Snakemake Workflow Usage Guide¶

The MPP package includes a Snakemake workflow that automates lumping and plot generation across multiple molecular systems and kernel configurations.

Prerequisites¶

Snakemake installed in the environment
MPP installed (the workflow uses the mpp.yml conda environment spec in workflow/)
Input data organized as described below

Directory Structure¶

Copy the workflow/ directory into your working directory alongside your data:

<workdir>/
├── workflow/
│   ├── Snakefile
│   ├── lumpings.yml
│   ├── mpp.yml
│   └── ...
└── example/                    # data root (configurable)
    └── <SystemName>/
        ├── input/
        │   ├── config.yml
        │   ├── traj            # microstate trajectory
        │   └── feature_traj   # multi-feature trajectory
        └── results/
            └── <lumping>/
                ├── Z.npy
                └── *.pdf

The data_root defaults to "example" and can be overridden from the command line without editing the Snakefile:

snakemake --config data_root=mydata ...

Configuration Files¶

Per-system config: `<data_root>/<SystemName>/input/config.yml`¶

Specifies input file paths and lumping parameters. See docs/usage_cli.md for the full key reference.
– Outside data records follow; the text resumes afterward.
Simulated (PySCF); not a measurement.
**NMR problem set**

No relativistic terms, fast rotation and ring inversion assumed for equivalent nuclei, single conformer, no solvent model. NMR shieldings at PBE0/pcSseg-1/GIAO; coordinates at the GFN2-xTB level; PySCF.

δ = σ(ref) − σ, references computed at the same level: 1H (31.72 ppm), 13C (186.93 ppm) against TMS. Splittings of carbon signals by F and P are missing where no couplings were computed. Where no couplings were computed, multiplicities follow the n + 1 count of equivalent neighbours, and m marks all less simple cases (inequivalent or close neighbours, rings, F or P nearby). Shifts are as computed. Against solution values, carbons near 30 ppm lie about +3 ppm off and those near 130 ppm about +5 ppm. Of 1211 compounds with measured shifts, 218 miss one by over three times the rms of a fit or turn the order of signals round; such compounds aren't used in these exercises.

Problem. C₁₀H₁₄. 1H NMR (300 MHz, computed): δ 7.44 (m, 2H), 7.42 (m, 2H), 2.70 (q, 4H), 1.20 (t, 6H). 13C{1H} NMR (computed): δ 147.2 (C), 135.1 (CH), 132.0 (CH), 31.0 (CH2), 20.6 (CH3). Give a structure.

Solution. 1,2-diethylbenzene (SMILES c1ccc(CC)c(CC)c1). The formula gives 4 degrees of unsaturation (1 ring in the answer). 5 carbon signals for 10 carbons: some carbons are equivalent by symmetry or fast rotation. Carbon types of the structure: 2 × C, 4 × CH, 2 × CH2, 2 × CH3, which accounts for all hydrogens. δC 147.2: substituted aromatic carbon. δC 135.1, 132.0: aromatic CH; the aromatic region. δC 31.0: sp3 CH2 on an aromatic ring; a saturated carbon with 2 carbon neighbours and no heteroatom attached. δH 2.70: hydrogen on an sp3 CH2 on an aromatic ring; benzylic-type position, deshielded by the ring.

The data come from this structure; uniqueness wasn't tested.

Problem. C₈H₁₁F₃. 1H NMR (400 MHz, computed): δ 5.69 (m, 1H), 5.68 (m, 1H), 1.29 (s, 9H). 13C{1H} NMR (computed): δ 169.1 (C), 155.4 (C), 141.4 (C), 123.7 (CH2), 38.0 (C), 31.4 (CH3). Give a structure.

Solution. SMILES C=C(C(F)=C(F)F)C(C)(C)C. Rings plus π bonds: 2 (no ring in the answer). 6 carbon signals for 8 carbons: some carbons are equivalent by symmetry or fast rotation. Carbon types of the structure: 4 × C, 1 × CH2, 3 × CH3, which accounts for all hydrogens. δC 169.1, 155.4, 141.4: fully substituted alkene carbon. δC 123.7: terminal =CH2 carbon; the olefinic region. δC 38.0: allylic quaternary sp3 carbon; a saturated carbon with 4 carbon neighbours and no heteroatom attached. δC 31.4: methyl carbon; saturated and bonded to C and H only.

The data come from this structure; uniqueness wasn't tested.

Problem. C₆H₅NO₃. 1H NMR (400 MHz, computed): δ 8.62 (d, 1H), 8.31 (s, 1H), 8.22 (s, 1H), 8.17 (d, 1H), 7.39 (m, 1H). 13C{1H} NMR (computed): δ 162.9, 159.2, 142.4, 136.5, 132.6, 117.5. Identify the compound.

source: example/SampleSystem/input

microstate_trajectory: traj
multi_feature_trajectory: feature_traj

lagtime: 20
pop_thr: 0.15
q_min: 0.5
frame_length: 0.2  # in ns / frame — required

Lumping definitions: `workflow/lumpings.yml`¶

Defines named lumping configurations. Each entry maps a lumping key to kernel_similarity (d) and feature_kernel (g) values.

t:
  kernel_similarity: T
  feature_kernel: none

kl:
  kernel_similarity: KL
  feature_kernel: none

t_js:
  kernel_similarity: T
  feature_kernel: JS

kl_js:
  kernel_similarity: KL
  feature_kernel: JS

js:
  kernel_similarity: none
  feature_kernel: JS

These keys become the {lumping} wildcard in Snakemake rules.

Workflow Rules¶

`gen_Z` — Run lumping and save Z matrix¶

Produces <data_root>/{system}/results/{lumping}/Z.npy.

Invokes:

python -m MPP.run {config} {d} {g} -Z {output}

`plot` — Generate a single plot¶

Produces <data_root>/{system}/results/{lumping}/{plot}.{ext} where {ext} is pdf or png.

Invokes:

python -m MPP.run {config} {d} {g} -Z {Z} -p {plot} -o {output}

`plot_all` — Generate all standard plots¶

Collects: sankey, dendrogram, ck_test, timescales, contacts, macrotraj, state_network, transition_matrix, transition_time in both pdf and png formats, plus macrostate_trajectory.txt. Most plots require only the microstate trajectory and feature trajectory. The contacts plot additionally requires cluster_file to be set in the system config — if absent, the rule will fail for that plot.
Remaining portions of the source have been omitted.